SOUTHERN DISTRICT OF TEXAS FINDS IN FAVOR OF INSURER’S CALCULATION AND APPLICATION OF COMMERCIAL GENERAL LIABILITY POLICY’S DEDUCTIBLE
Federal District Judge Gray Miller for the Houston Division of the Southern District of Texas ruled in favor of an insurer’s interpretation of a commercial general liability policy’s calculation of a deductible for damages to various oil and gas properties resulting from Hurricane Ike. In Saratoga Res., Inc. v. Am. Intern. Group., Inc., 2015 WL 1602130 (S.D. Tex. Apr. 9, 2015), the insured made a claim for $3,085,047 in damages. After deducting damages the adjuster determined were not related to Hurricane Ike and $912,500 for the policy deductible, the insurer paid $2,001,191. The insured disagreed with the manner the deductible was calculated, and asserted the deductible should be $400,000, not $912,500. The insured filed this lawsuit seeking a declaratory judgment that its interpretation of the policy’s terms relating to the deductible are correct and the insurer breached the policy because it did not tender the complete amount due under the policy. The insurer filed a cross-motion for summary judgment.

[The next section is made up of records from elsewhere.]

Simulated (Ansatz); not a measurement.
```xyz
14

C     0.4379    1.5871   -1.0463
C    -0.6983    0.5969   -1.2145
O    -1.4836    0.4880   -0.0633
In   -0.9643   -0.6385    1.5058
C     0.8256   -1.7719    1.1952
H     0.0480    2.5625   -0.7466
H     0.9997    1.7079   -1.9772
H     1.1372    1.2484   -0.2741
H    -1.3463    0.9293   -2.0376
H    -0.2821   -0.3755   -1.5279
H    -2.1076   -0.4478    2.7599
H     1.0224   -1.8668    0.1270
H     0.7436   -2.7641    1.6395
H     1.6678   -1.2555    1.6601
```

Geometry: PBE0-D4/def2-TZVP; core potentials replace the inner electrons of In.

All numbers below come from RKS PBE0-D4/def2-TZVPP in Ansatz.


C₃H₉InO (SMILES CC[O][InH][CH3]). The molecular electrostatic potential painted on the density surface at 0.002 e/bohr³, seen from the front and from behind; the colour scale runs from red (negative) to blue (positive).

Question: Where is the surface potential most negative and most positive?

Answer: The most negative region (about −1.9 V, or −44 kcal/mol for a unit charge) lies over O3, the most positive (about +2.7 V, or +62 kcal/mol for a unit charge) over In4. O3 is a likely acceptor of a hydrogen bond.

The insurer interpreted the deductible provision as unambiguously requiring the insured to pay 5% of the total insurable values of each damaged property, added together, which it calculated to total $912,500. The insured contended the policy unambiguously prohibited any deduction exceeding the “largest applicable deductible” and that the deductible should be calculated to be 5% of the value of the property with the highest total insured value, which is valued at $8,000,000. Five percent of $8,000,000 leaves a deductible of $400,000.
The court determined that the deductible calculation under the Policy was not ambiguous. Judge Miller noted that the parties agreed that Hurricane Ike quailed as a “named windstorm” therefore “[e]ach claim for loss or damage” was “subject to a per occurrence retention amount” of “5% of Total Insurable Values at the time and place of loss, subject to a minimum of $250,000 any one occurrence.” The court concluded the insured’s interpretation that 5% of the insurable value of each damaged property is a “deductible amount” and that the total deductible cannot exceed 5% of the highest valued property was not reasonable. The preceding paragraph in the policy indicated that one must consider the “total insurable values.” If the phrase “two or more deductible amounts” in the next paragraph means taking 5% of two or more properties to arrive at two or more deductible amounts, the use of the word “total” in the phrase “total insurable values” would have no meaning. There also would be no reason to use the plural noun “values.” Judge Miller reiterated courts must “examine and consider the entire writing in an effort to harmonize and give effect to all the provisions of the contract so that none will be rendered meaningless.”
The court concluded a reasonable interpretation which takes the entire writing into account is that “5% of total insurable values” means a 5% of the total, or sum, of the insurable values of each damaged property. The term “total insurable values” contains the word “total” and it is a plural phrase, both of which indicate that more than one value is included. Judge Miller determined if the phrase is interpreted this way, it does not conflict with the next paragraph, which provides instruction when “two or more deductible amounts” apply, because a plain reading of this section indicates that different types of deductibles may apply, as opposed to different deductibles for each property. The deductible is calculated by adding the insurable values of each damaged property and taking 5% of the total. Accordingly, the court denied the insureds’ motion for summary judgment and granted the insurer’s cross-motion for summary judgment.